Howe combined the religious promises contained within "Canaan's Happy Shore" with the soldiers' righteous dedication celebrated in "John Brown’s Body." The new song suggested that the soldiers she passed in her carriage were fighting to build God's Kingdom on earth. In the very first line she proclaimed that this was no common historical event unfolding before them. This war was being fought to bring about "the glory of the coming of the Lord." In other words, crushing the South was part of a much larger series of events—the Second Coming of Christ and the realization of God's kingdom on earth.

In the second and third lines, Howe made it even clearer that God was striding alongside man in his resolution to wipe out the evil that plagued the nation. God was trampling things, shooting lighting, and swinging a terrible sword. And for those slow to get the point, Howe stressed again in the first lines of the second verse that God had sided with the North: "I have seen Him in the watch fires of a hundred circling camps."

Nations and armies almost always manage to find God on their side, but "Battle Hymn of the Republic" employed Biblical passages and quickly recognizable Christian phrases to make a very specific argument. God did not just favor the Union. He was marching alongside the Union soldiers as they paved the way for the Second Coming of His Son and the realization of His kingdom on earth.

The War Takes on a Higher Purpose

Howe's words were printed on the cover of The Atlantic Monthly in February 1862, and by the time the Union Army took the field for their spring campaigns, soldiers were already singing the song. 

More than just providing catchy marching music, the deeply religious and self-righteous song gave greater meaning to the North's cause.

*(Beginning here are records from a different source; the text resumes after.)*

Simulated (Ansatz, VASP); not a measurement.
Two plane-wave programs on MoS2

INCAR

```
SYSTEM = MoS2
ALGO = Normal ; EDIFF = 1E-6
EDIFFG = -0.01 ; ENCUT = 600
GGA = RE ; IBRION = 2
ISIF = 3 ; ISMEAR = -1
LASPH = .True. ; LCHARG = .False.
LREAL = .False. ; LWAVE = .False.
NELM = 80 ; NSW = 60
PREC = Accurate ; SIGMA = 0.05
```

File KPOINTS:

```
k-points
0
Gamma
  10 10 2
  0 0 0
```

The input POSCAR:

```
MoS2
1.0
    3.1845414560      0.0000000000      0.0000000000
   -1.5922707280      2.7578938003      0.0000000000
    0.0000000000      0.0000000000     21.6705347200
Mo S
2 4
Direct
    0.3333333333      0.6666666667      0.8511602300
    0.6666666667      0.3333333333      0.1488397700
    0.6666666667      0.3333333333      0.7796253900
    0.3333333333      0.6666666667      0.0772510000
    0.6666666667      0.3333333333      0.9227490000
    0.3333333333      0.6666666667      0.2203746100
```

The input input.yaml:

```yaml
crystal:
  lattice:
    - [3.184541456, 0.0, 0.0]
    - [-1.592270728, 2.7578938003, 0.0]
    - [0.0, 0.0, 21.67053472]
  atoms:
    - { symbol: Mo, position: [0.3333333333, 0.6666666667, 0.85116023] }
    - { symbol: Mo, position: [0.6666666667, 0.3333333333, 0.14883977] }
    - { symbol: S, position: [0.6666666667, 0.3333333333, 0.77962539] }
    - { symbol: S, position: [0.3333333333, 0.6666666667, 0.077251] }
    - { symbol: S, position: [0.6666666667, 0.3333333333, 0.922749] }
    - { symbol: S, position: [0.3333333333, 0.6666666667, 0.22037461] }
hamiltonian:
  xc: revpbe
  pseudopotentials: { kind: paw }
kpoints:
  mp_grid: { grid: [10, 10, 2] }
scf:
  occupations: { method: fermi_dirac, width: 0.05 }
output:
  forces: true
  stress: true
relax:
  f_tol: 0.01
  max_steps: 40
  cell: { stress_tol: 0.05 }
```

Abraham Lincoln had taken a narrow lawyer's approach the previous year in explaining why Northerners must fight. In rejecting the South's defense of secession, he had argued, "No State upon its own mere motion can lawfully get out of the Union," and therefore, "resolves and ordinances to that effect are legally void." (Source)

But he'd also rejected abolitionists' pleas that he make freeing the slaves one of his war aims. It was about preserving the Union, he insisted:

My paramount object in this struggle is to save the Union, and is not either to save or to destroy slavery. If I could save the Union without freeing any slave I would do it, and if I could save it by freeing all the slaves I would do it; and if I could save it by freeing some and leaving others alone I would also do that. What I do about slavery, and the colored race, I do because I believe it helps to save the Union; and what I forbear, I forbear because I do not believe it would help to save the Union. (Source)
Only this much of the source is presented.